Good luck with that.
California Representative Kevin McCarthy, the chief recruiter for House Republicans, said he wants his party to select candidates based less on ideology and more on their chances of winning. The goal, he said, is to seek out prospects who are ethnically diverse, female, less partisan and even supportive of abortion rights. So far, these efforts are more concept than reality.
Ha ha ha ha ha ha ha ha ha ha!!!!
Yeah, "more concept than reality", because anytime you put up a more electable Republican, their crazy base and their allies in talk radio, Fox News, and the Club for Growth make sure to sabotage. They've just landed their single most electable candidate for any office in Charlie Crist in Florida, yet their crazy base is rallying around Mario Rubio.
And remember Republican Jim Tedisco in right-leaning NY-20? He lost, in huge part, because of his inability to stray from his party's self-destructive orthodoxy on Obama's stimulus bill. Republicans aren't about to become more tolerant of orthodoxy-busting candidates.
Remember when we were in the minority, the netroots rallied around conservative Dems like Stephanie Herseth and Ben Chandler, Jon Tester and Jim Webb. Thankfully for Democrats, Republicans are incapable of such ideological tolerance.

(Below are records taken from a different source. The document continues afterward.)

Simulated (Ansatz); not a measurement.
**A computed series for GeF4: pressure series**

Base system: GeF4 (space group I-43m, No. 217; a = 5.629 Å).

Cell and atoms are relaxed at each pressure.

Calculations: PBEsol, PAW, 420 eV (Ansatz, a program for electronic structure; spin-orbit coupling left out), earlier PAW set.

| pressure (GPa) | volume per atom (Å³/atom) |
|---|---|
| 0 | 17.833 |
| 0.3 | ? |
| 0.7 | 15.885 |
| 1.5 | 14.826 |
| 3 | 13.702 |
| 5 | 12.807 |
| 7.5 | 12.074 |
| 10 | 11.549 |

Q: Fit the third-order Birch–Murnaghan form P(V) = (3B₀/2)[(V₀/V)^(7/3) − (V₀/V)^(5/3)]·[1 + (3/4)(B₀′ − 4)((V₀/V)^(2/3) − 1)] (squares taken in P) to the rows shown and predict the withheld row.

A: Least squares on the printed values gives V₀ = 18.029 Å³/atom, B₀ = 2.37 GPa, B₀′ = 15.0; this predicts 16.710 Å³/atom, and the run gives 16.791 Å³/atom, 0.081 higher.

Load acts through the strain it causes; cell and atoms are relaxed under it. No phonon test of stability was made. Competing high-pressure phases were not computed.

As for more diverse candidates? In both chambers of Congress, Republicans are down to a single Jewish member, four Cuban-Americans (no non-Cuban Latinos), no African Americans, one Asian (who is a guaranteed loss in 2010), and just 21 women out of 218 total seats, or less than 10 percent. (While not great, Dems are significantly better with 70 women in the 313-strong caucus, or 22%.)
Update: Along these lines, Dave Weigel has a great piece on the intolerant conservative grassroots:
DeVore, who attended a Tea Party in Modesto, contrasted his record with Fiorina’s tacit support of the economic stimulus and the national party’s belief that self-funding, “inexperienced, dilletente politican wannabees” could save the party in California. “That’s the path of least resistance and it leads to defeat,” said DeVore. “Even if they win some seats, they will wind wind up with principle-less individuals who perpetuate themselves in power. We saw what happened with that in 2006 and 2008. If we want the GOP to succeed in the future we need to get back to what makes us different than the Democrats.”
As the NRSC continues to push for more moderate candidates, conservatives like Rubio, Toomey and DeVore have allies in high places. “It is always a problem when Republicans are not faithful to conservative views,” said James Bopp, Jr., the Indiana RNC committeeman who is pushing for the party to pass a resolution asking the Democrats to rename themselves the Democrat Socialist Party. “When that happens, people become confused about the differences between Republicans and Democrats, and that is a prescription for Dem success.”
The message is literally, "if you didn't attend a tea party, no need to apply".